A few weeks back my friend Sue rushed up to me outside Walmart, on a Sunday afternoon just after church (Shhh!).
‘I’ve got to tell you…we’re going to be filmed for TV at the market and meet Nick Nairn and Paul Rankin!’
It turns out that she’d been selected to be interviewed and her food taste-tested by Chefs Nick Nairn and Paul Rankin for their Big Food Trip show. Few Canadians would know who they are, but us Brits, having grown up in the UK watching ‘Ready, Steady, Cook!’ We do. They’re both Chefs who have Michelin Starred restaurants and they’ve made many TV appearances on cooking shows, and now they have their own series together.
When we first visited Fredericton back in 2008 our friends, who had recently moved to Canada themselves, took us to meet the Warrington family. ‘You have to meet them,’ they said. So they took us on a drive out into the New Brunswick countryside to Harvey, to their farm. The kids thought it was great as at that time they lived in a house with a swimming pool room, and their kids are roughly the same ages as ours. They moved out to Canada from the UK a few years before us to start a business making preserves which they mainly sell at Fredericton Boyce Farmers’ Market. Soon it was more than that as they moved into baking as well, selling yummy pies and cakes. Shortly after we moved here they moved to a bigger farm with much more land and potential.
On those first visits, Sue encouraged us to take the plunge and move here. At the time I was thinking of doing the market myself, thinking that I might be able to make some money through baking. That didn’t happen quite as I’d hoped, but Sue is always an encouragement. Whether I drop by her stall or on the odd occasion we make it out to the farm I come away feeling better than when I arrived.
Every Saturday they’re at the market here and they also have a stall at St Andrews Farmers’ market during the week as well for five months of the year. It’s hard work week in and week out, but it really is a family business, they’re all in it together. Now everywhere you look in the market there’s a Warrington because their kids have got Saturday jobs with other sellers too.
When Sue said they were going to be interviewed for the programme I was happy for them. Of course anyone who knows me will know that I can’t resist being curious where TV cameras are concerned. A British TV crew in Fredericton! Well, I have to be there just to watch…

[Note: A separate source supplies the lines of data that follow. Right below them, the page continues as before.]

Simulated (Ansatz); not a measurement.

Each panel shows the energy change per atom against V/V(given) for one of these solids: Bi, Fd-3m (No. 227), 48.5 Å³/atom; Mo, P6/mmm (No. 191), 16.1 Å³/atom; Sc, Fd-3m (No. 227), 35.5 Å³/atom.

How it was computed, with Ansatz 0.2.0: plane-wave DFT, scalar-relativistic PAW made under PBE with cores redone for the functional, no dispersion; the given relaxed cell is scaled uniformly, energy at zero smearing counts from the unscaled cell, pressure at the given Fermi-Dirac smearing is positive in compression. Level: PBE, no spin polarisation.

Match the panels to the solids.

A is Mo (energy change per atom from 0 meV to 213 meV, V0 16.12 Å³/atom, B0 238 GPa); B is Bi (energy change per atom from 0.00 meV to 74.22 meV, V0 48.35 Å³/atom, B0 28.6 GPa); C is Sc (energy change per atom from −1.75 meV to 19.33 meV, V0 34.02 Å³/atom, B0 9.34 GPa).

I messaged Sue the night before and asked what time the filming would take place. She replied by asking me if I’d like to come and help for a few hours as her husband Keith didn’t really want to. I understand this. When I did a life swap for This Morning on ITV, Tim didn’t really want much to do with it. He kept away from the cameras as much as possible (pretty hard when they’re in the house). It’s my dream, his nightmare, as I’ve said before.
On Saturdays if I’m working at the library in the afternoon, I’m usually killing time doing chores or running errands before I have to go late morning, so it made a change to be behind The Warrington Farm stall. It was fun to be there waiting with Sue for the cameras and then the chefs to arrive. They would be visiting a few of the market sellers so we watched them getting nearer. Sue and the twins, Danny and Jasmine helped me to learn the ropes before they went to work. I served customers as best I could while Sue was spoken to by the producers, the cameras came to take some shots of the food, and then later when the chefs came to taste test a couple of her bakes. They loved the raspberry pie – it is delicious – and told her that she could ‘teach Paul Hollywood a thing or two’ about pastry. Fun to be the bystander, gaining vicarious enjoyment from the sidelines, and Sue does deserves the praise. We did get a picture together at the end in which I have a stupid grin – seems to be my usual photo-with-anyone-remotely-famous-face.
More than anything though I had a few hours chatting to a great friend. Take away all the cameras and celebrity chefs. We were like two giggly teenagers. I went off to my actual job later feeling a whole lot better than I usually do (I struggle with working weekends).